Sunday, September 04, 2005

Arranged a morning pickup for tommorrow. All that is really left to do now is to read my runes, and see if I can drag some insight from myself with a little hook to my higher intuitive sense. I've enjoyed all this, even if in a way, I am no closer to resolving the question of what to do next, least in the materialistic sense. But then, that may be a point I have yet to fully grasp, that there is no difference between what I do, who I am, and what I believe. I've always been wary of that, since danger does lay this way into narrowness and zealotry, but then I've been acting like a frothing maniac at times when confronted with views outside my own... Crap. Anyways, there's alot to do, but least I feel back on track more. So much of what I believe really focuses on the multi-dimensional nature of human motion, the metaphysical push of experential momentum. I don't know where the money is coming from, but I really want to try yoga now, and after being here, I'd like to learn to row. I get the oddest urges, for a lazy man.

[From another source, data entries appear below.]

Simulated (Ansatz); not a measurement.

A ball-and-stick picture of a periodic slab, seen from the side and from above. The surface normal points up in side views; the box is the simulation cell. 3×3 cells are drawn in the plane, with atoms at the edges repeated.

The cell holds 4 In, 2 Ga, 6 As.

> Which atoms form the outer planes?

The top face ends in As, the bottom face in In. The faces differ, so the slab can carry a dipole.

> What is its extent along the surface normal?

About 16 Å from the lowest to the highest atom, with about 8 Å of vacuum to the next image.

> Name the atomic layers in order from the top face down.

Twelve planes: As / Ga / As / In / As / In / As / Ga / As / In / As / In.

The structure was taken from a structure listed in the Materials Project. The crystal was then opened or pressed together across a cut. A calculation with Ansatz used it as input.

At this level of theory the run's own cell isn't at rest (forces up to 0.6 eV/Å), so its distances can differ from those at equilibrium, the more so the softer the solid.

Anyways, I'll leave you with something from the last chapter of the Diamond Sutra, or The Perfection of Wisdom:

"Furthermore, Subhuti, if a fearless bodhisattva filled measureless, infinite worlds with the seven jewels, and gave them as an offering to the tathagatas, the arhans, the fully-enlightened ones, and a noble son or daughter grasped but a single four-line gatha of this teaching on the perfection of wisdom and memorized, discussed, recited, mastered and explained it in detail to others, the body of merit produced by those noble son or daughter as a result would be immeasurably, infinitely greater. And how should they explain it? By not explaining. Thus it is called 'explaining.'

"As a lamp, a cataract, a star in space
an illusion, a dewdrop, a bubble
a dream, a cloud, a flash of lightning
view all created things like this."

All this was spoken by the Buddha to the joy of the elder Subhuti, the monks and nuns, the laymen and laywomen, the bodhisattvas, the devas, humans, asuras and gandharvas of the world all whom were greatly pleased with that the Buddha had said."